Last week I attended a Nashville Girl Geek Dinner workshop for the first time. My initial goal for attending was as a reconnaissance mission because I wanted to know more about the forum and the audience size of the workshop. You see, every month a different company sponsors the GGD and Ingram is sponsoring the July event and have asked me to be on the speaker panel. This is HUGE for me because I have a fear of public speaking. However, talking in front of groups is becoming a prevalent part of my job and I don’t want to turn down good networking opportunities because of a fear that I could probably become comfortable with if I put some effort into it. Part of that effort is to say, “yes” to things like being on a panel without giving myself time to get nervous about it. When I realized that the workshop was on “How to Write Effective User Stories”, I knew that it was for me because user stories come up often when talking to developers about new functionality for the system.
What’s a user story, you ask? Thanks to the workshop, I can break it down for you.
A story is essentially a person with a problem but a user story takes the person and the problem and adds the benefit that the user wants to achieve. User stories come up a lot when talking about agile methodologies on developer teams because a well written user story tells a developer, in everyday language, how the system should function to proceed with coding. User stories can be written using a basic formula to tell explain the “who”, “what”, and “why” of the change being requested.
“As a user, I want to do something, so that I gain this benefit.”
The user story we had for the workshop went like this, “As a business owner, I want a workshop so that I can express my ideas to developers.”
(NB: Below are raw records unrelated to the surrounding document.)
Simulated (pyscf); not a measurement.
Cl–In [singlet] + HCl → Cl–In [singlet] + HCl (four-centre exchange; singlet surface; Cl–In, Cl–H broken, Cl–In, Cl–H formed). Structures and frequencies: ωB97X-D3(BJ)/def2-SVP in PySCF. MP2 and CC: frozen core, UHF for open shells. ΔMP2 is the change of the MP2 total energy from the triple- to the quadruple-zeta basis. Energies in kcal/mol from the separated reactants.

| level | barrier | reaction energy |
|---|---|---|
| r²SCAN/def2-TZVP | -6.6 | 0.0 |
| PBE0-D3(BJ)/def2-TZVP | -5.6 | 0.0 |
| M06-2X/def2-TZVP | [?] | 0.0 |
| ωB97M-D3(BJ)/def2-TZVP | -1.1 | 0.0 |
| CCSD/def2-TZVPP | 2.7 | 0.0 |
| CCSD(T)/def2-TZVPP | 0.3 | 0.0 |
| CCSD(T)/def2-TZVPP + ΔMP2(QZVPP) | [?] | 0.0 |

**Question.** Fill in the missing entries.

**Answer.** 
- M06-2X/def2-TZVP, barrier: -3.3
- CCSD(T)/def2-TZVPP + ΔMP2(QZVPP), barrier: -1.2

Good user stories meet the criteria of the INVEST mnemonic.
- Independent – the story is a single entity of work and is not dependent on another user story
- Negotiable – can be changed or rewritten as needed
- Valuable – provides value to the user
- Estimable – the time to complete the story can be estimated
- Small – the work to achieve the story can be completed in a sprint
- Testable – there are ways to verify the success of the story by way of acceptance criteria
Once we had an idea of what a user story was and how to write them, we were presented with a real world scenario to create user stories for. David Blutenthal, the CEO and co-founder of an app called Moodsnap – “a music storytelling network that combines music and images to spur discovery and deeper connections” provided samples of user personas that would use the app. Based on these personas, the attendees created user stories to solve problems that a real user might have or want to do with the app. It was motivating to hear people around the room come up with different user scenarios and issues and detail those in the form of a user story that could be taken back to a developer team.
At the end of the night, I not only got a feel for how the dinners are formatted, but I also left with a skill that I can take back to work to help create shared understanding between our business owners and the developers about changes to the platform. I’d call that a productive evening!